Taking a deep breath and practicing compassion

This morning there was an e-mail from one of the two 101 students who had fucked up. He apologized for giving me the impression that he was making assumptions--but he still didn't ask what he could to about the situation, which to me sounded like he was still making an assumption. However, after firing off another angry salvo, I arrived at the office to find him hovering outside my office door: he'd just dropped off the hard copy of the paper, and since I had a few minutes before I had to be at Advisement, I brought him into the office and talked rather sternly to him. I won't get into the entire content of the conversation, but at the end of it, I told him I was still angry and didn't want to make any decisions about how to handle his paper until I'd cooled down--so I'd talk to him in class, by which time I'd have had a chance to get over being angry.
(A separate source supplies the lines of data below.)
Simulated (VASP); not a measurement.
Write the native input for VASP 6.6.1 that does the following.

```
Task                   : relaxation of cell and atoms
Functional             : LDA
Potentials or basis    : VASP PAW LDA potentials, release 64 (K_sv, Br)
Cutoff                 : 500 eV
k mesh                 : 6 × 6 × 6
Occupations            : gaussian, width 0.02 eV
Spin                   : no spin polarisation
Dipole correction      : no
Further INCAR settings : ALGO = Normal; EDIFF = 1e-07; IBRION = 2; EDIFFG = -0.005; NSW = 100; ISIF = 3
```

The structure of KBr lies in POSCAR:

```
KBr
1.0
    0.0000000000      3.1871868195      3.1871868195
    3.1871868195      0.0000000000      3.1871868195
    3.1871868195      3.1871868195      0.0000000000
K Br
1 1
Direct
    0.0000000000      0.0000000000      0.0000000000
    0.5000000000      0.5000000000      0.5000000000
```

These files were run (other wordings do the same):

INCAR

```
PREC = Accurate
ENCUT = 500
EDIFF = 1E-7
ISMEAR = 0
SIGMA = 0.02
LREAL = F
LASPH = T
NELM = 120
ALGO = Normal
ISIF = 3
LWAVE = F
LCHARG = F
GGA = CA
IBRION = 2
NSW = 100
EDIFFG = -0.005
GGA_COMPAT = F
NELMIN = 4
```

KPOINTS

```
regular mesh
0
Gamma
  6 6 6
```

When I got to class, the other student was there--and I said, "You haven't checked your e-mail." She said she hadn't, and said that she thought I'd said something sometime about how I would work from the Turnitin copy or something... Um, no. She had the hard copy with her--along with a prescription pad note that she'd been in the doctor's office on Monday. I don't accept doctor's notes, and I had believed her in any case, but that wasn't the point. I took the paper from her, returned the doctor's note, and said I'd talk to her later. I returned the papers to the three students who had submitted theirs on time. Then I talked to the young man who'd had his with him on Monday but just hadn't remembered to give it to me at the end of class: I told him I'd mark it in class, provide feedback--but I'd take a late penalty.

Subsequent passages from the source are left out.